Skype made a funny "explanation" of the problem...

Lets say, people download updates on Tuesday in the US, on Wednesday in 
Europe and just happen to reboot their computers simultaneously on Thursday? 

As I remember, there were two primary theories of the problem source:

  1.. Microsoft's updates
  2.. DoS attack
It seems Skype has decided to make their own theory based on these two: so 
it was a DoS, but not an attack, and it was updates fault, but not Microsoft's.

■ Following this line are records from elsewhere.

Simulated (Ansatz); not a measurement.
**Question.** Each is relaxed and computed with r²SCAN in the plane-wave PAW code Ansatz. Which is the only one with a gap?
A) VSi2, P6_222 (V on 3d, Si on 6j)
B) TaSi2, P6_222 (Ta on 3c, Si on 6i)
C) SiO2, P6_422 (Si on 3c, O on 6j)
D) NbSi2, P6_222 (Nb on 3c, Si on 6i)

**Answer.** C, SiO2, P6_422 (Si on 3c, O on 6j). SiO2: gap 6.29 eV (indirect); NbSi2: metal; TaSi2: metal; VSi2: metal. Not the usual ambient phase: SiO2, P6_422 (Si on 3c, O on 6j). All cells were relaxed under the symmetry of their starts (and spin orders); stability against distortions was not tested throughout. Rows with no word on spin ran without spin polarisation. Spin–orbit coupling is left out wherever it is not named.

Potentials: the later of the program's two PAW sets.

I do believe that the DoS Exploit, published at, might 
have such an impact, but it's impossible to prove anything and it's not 
necessary. I just would like to say, that Skype could came up with more 
realistic story, for example: someone made a mistake in the code, or they 
were trying to implement new feature and everyone would believe, even me :)

Best regards,

Valery Marchuk

----- Original Message ----- 
From: "Steven M. Christey" <>
To: <>; <>
Sent: Monday, August 20, 2007 8:39 PM
Subject: Re: Skype Network Remote DoS Exploit

> The outage being experienced by Skype was apparently due to massive
> simultaneous reboots and reconnects after systems installed their
> Windows patches.
> from
>   The disruption was triggered by a massive restart of our users'
>   computers across the globe within a very short timeframe as they
>   re-booted after receiving a routine set of patches through Windows
>   Update.
>   The high number of restarts affected Skype's network resources.
>   This caused a flood of log-in requests, which, combined with the
>   lack of peer-to-peer network resources, prompted a chain reaction
>   that had a critical impact.
> I wonder how many other services are impacted by simultaneous Windows
> scheduled updates.
> Anyway... given that this was going on at the time the
> exploit was released, and the exploit only claims a DoS (and only
> seems to make a series of requests to long URIs), was the exploit
> actually effective, or was the "DoS" just part of the larger outage?